[Qemu-devel] converting the block layer from coroutines to threads

qemu-devel.nongnu.org archive mirror
 help / color / mirror / Atom feed

* [Qemu-devel] converting the block layer from coroutines to threads
@ 2012-02-24 19:02 Paolo Bonzini
  2012-02-24 19:22 ` Anthony Liguori
  0 siblings, 1 reply; 5+ messages in thread
From: Paolo Bonzini @ 2012-02-24 19:02 UTC (permalink / raw)
  To: qemu-devel, Stefan Hajnoczi

Hi all,

a few weeks ago Stefan Hajnoczi pointed me to his work on virtio-blk
performance.

Stefan's work had two sides.  First, he captured very nice performance
data of the block layer at
http://www.linux-kvm.org/page/Virtio/Block/Latency; second, in order to
measure peak performance, he basically implemented "vhost-blk" in
userspace.  This second part adds a thread for each block device that is
activated via ioeventfd and converts virtio requests to AIO calls on the
host.  It is quite restricted, as it only supports raw files and Linux
AIO, but it achieved performance improvements of IIRC 2-3x on big machines.

We talked a bit about how to generalize the work and bring it upstream,
and one idea was to make a fully multi-threaded block/AIO layer.  This
is a prerequisite for processing devices in their own thread, but it
would also be an occasion to clean up several pieces of code, magically
add AIO support for Windows, and probably be a good step towards making
libblockformat.

And, it turns out that multi-threading block is not that difficult.

There are basically two parts in converting from coroutines to threads.
 One is to protect shared data, and we do quite well here because we
already protect most bits with CoMutexes.  The second is to remove
manual scheduling (CoQueues) and replace it with standard thread
synchronization primitives, such as condition variables and semaphores.

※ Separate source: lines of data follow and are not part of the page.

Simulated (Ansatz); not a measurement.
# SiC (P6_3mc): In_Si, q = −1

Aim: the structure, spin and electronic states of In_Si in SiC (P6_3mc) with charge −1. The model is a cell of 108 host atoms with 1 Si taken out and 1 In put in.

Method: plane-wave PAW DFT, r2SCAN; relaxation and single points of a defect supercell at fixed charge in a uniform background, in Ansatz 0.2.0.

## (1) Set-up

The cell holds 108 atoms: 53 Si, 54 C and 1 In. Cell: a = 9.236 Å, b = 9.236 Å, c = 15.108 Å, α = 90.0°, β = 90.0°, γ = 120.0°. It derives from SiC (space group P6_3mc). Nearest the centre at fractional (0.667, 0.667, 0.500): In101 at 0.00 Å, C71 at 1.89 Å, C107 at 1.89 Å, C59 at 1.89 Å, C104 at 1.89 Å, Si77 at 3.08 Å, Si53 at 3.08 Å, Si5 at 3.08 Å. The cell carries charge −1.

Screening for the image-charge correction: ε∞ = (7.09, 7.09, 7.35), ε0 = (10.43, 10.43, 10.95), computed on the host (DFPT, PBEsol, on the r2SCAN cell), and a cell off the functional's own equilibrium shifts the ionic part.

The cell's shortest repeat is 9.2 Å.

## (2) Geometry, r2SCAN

For the first part, there are relatively few pieces of data that are
shared by multiple coroutines and need to be protected by blocks, namely
bottom halves and timers.

For the second part, CoQueues are used by the throttled and tracked
request lists.  These lists also have to be protected by their own mutex.

I have made an attempt at it in my github repo's thread-blocks branch.
The ingredients are:

- a common representation of requests, based on BdrvTrackedRequest but
subsuming RwCo and other structs.  This representation follows a request
from beginning to end.  Lists of BdrvTrackedRequests replace the CoQueues;

- a generic threadpool, similar to the one in posix-aio-compat.c but
with extra services similar to coroutine enter/yield.  These services
are just wrappers around condition variables, and do not prevent you
from using regular mutex and condvars in the work items;

- an AIO fast path, used when none of the coroutine-enabled goodies are
active;

A work item in the thread-pool replaces a coroutine and, unlike
coroutines, execute completely asynchronously with respect to the
iothread and VCPU threads.  posix-aio-compat code is replaced by
synchronous entry-points into the "file" driver.  An interesting point
is that (unlike coroutine-gthread) there is hardly any overhead from
removing the coroutines, because:

- when using the raw format, more or less the same code is executed,
only in raw-posix.c rather than in posix-aio-compat.c;

- when using qcow2, file I/O will execute synchronously in the same work
item that is already being used for the format code.  So format I/O is
more expensive to start, but this is compensated completely by cheaper
protocol I/O.  There can be slowdowns in special cases such as reading
from non-allocated clusters, of course.

qcow2 is the only format that uses CoQueues internally.  These are
replaced by a condition variable.

rbd, iSCSI and other aio-based protocols will require new locking, but
are otherwise not a problem.

NBD and sheepdog have to be almost rewritten, but I expect the result to
be simpler because they can mostly use blocking I/O instead of
coroutines.  Everything else works with s/CoMutex/QemuMutex/;
s/co_mutex/mutex/.

When using raw on AIO, the QEMU thread pool can be bypassed completely
and I/O can be submitted directly from the iothread.  Stefan measured
the cost of an io_submit to be comparable to the cost of waking up a
thread in posix-aio-compat.c, and the same holds for my generic thread pool.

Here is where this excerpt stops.